Modified trains could harvest CO2 directly from the air
Image credit: Dreamstime
Rail systems around the world could be harnessed to capture carbon dioxide using specially designed trains, researchers from the University of Sheffield have said.
The Sheffield team has been working with US-based start-up CO2Rail to design direct air capture (DAC) equipment that can be placed within special rail cars on already running trains to absorb carbon from the atmosphere, helping to mitigate the impact of climate change.
The DAC rail cars work by using large intakes of air that extend up into the slipstream of the moving train to move ambient air into the large cylindrical CO2 collection chamber and eliminate the need for energy-intensive fan systems that are necessary with stationary DAC operations.
The air then moves through a chemical process that separates the CO2, allowing the rest of it to travel out of the back or underside of the car and return to the atmosphere.
After a sufficient amount has been captured, the chamber is closed and the harvested CO2 is collected, concentrated, and stored in a liquid reservoir until it can be emptied from the train at a crew change or fuelling stop into normal CO2 rail tank cars.

A mockup of the proposed train carriage
Image credit: Bachman Et Al Joule
It is then transported into the circular carbon economy as value-added feedstock for CO2 utilisation, or to nearby geological landfill sites.
Each of these processes is powered exclusively by onboard-generated sustainable energy sources that require no external energy input or off-duty charging cycles.
In addition to the DAC system, the researchers plan to install regenerative braking on trains to maximise efficiency. Currently, this energy is dissipated on trains in the form of heat and discharged out of the top of the locomotive during every braking manoeuvre.
Eric Bachman of CO2Rail Company, said: “On average, each complete braking manoeuvre generates enough energy to power 20 average homes for an entire day so it is not a trivial amount of energy.
“Multiply this by every stop or deceleration for nearly every train in the world and you have about 105 times more energy than the Hoover Dam produces within that same period."
Professor Peter Styring, from the University of Sheffield and co-author of the research, said: “The direct capture of carbon dioxide from the environment is increasingly becoming an urgent necessity to mitigate the worst effects of climate change.
“Currently the enormous amount of sustainable energy created when a train brakes or decelerates is simply lost. This innovative technology will not only use the sustainable energy created by the braking manoeuvre to harvest significant quantities of CO2, but it will also take advantage of many synergies that integration within the global rail network would provide.

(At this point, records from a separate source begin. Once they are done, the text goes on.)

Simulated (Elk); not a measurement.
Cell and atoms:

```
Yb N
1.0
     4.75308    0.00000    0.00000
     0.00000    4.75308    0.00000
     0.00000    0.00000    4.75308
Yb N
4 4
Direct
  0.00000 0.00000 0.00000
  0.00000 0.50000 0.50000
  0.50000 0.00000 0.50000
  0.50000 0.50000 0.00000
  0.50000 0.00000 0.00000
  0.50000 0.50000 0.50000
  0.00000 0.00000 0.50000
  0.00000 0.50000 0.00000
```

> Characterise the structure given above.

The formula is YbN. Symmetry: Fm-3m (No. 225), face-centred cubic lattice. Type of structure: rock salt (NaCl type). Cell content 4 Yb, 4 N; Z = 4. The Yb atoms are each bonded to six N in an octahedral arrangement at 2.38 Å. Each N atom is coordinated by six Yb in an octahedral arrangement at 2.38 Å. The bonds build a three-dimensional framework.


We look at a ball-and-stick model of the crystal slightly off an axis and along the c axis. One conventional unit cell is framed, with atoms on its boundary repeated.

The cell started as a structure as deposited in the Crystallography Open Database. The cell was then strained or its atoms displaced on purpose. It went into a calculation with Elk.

“The technology will harvest meaningful quantities of CO2 at far lower costs and has the potential to reach annual productivity of 0.45 gigatons by 2030, 2.9 gigatons by 2050, and 7.8 gigatons by 2075 with each car having an annual capacity of 3,000 tonnes of CO2 in the near term.”
Unlike stationary DAC operations, which require large areas of land to build equipment and to construct renewable sources of energy to power them, the system would be transient and generally unseen by the public.